This page represents some of my experiments with propagation, growing bamboo from seed, and other related items. I started in 2001 with my bamboo collection. I learned from many sources. This page will change based on what I find to be the best methods. You can even submit one yourself. Are ya' excited yet?

Fertilizing Bamboo in Deep South Texas: The information presented here is for the Rio Grande Valley in Deep South Texas. In Harlingen, we only get an average of 27 inches of rain each year. Our soils are alkaline. Most of the soil on the Boonut Farm is identified as "Raymondville Clay Loam" (RE) by the United States Department of Agriculture in their soil survey for Cameron County. This soil is very flat with slow permeability and slow runoff. Because Harlingen's North main drain runs through the property, drainage is not a major problem. There are veins of sand running throughout the property. These areas are the exact opposite of the rest of the property. These areas require quite a bit more water. Water on the property is supplied primarily by 12" irrigation pipes. There are 4 stand pipes that provide access to the gravity fed irrigation system. The property can be flooded in one day. City water is piped in throughout the property. There are also two 60' wells with 2" pipes. The farm is 33' above sea level.

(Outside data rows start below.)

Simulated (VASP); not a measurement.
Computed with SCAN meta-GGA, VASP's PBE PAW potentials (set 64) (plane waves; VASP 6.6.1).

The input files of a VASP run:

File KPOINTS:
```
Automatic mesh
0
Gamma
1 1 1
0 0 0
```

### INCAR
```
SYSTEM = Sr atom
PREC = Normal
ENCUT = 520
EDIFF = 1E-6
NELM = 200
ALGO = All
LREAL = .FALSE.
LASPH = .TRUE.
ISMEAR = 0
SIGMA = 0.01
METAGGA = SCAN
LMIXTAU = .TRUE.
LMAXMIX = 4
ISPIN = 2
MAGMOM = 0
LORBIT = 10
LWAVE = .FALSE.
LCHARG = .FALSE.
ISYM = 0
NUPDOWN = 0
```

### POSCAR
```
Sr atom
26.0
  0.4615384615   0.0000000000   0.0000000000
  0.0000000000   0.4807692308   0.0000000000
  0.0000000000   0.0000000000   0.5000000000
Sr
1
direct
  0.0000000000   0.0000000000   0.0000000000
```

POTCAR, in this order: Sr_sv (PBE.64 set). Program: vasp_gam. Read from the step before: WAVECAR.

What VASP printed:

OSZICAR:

Because of the clay loam soils and little rainfall, all bamboo must be mulched regularly with about 8 - 12 inches of mulch. I use Cypress Mulch because of the high acidity of the mulch. I use flooding, regular watering from city water and well water to ensure the soil does not crack and become brick hard. I also use Sahara Bermuda Grass to protect the soil from eroding or being blown away by the occasional high winds. This soil treatment also keeps a certain amount of moisture from being evaporated by the intense heat and high winds in deep South Texas.

There are a number of nurseries that sell fertilizers especially made for our soils. In my opinion, in addition to this fertilizer, I add Hi-Yield's "Soil Sulfur" and granular Ammonium Sulfate about two to three times a year. When I plant a bamboo, I add Agriform's fertilizer tablets (20-15-5 with minors)... usually about 5 per plant. I add these tablets down about half way down the root ball as I fill the hole with additional soil. You want to be careful when adding the soil sulfur and ammonium sulfate. I use around half a cup of each for bamboo that is 5 - 8 feet in diameter at the base. I try to spread 75% of both products out about 2 - 3 feet from the closest culm to encourage root growth away from the clump.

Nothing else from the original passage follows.